New sculptures unveiled Thursday at Second and Des Moines streets

By ANNE BLANKENSHIP – Daily Freeman-Journal

Art is alive and blossoming in Downtown Webster City, thanks to two new sculptures which have been installed at the corner of Second and Des Moines St.

Members of the Arts R Alive in Webster City committee held the sculpture reveal and reception Thursday night with about 30 people gathering to view the artworks.

Janet Adams welcomed the group and introduced her committee members and Mayor John Hawkins who talked about the importance of art to in the community.

“This is a great opportunity for the city to join with the art group,” he said. “We want to embrace the arts and having them downtown seemed like the obvious thing to do. The more we have downtown, the better off we’ll be.”

On the northwest corner, a tall metal sculpture, entitled “Cascade,” created by Cameron Mitchell of Webster City, is a static function piece. The sculpture is designed to catch rain water and snow, which then trickle down through the piece’s petals.

“In the winter time, it forms wonderful icicles out of every little spot the water comes out,” he said. Mitchell’s artwork was moved to downtown from West Twin Park where it was part of last summer’s Arts R Alive Sculpture event.
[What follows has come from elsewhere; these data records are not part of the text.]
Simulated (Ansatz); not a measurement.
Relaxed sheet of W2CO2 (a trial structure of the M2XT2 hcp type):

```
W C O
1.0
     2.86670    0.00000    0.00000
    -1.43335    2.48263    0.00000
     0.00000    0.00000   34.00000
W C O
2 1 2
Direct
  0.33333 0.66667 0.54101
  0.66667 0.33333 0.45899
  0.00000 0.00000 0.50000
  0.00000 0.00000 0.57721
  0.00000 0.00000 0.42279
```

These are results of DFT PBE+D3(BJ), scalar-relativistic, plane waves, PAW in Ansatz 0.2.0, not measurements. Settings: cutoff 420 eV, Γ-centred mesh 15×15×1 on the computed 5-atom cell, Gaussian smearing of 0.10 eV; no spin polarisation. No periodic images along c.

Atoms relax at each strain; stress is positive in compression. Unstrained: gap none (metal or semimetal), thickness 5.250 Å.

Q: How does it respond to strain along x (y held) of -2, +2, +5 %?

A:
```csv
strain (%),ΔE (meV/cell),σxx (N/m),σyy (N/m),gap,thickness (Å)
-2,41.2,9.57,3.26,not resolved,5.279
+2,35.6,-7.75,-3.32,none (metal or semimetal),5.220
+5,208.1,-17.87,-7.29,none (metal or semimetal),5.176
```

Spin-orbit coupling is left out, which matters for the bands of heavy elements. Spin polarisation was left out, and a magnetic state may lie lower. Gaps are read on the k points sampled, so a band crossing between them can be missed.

The second sculpture, located on the southwest corner, was designed with the help of a focus group. Artist Tim Adams took the group’s ideas and created an aluminum and colorful plexiglass piece designed to represent the waters of the Boone River and the area’s rich agricultural heritage. The centerpiece of the sculpture is a curved section which spins when the wind catches it.

“The plexiglass has been my favorite material to use because it pulls color out instantly,” he said.

Following the unveiling, those attending moved to Mornin’ Glory Coffee Shop for refreshments and live music.

Arts R Alive will host its 8th anniversary sculpture event in West Twin Park on Aug. 1-2. Street painting on Seneca Street will begin July 28.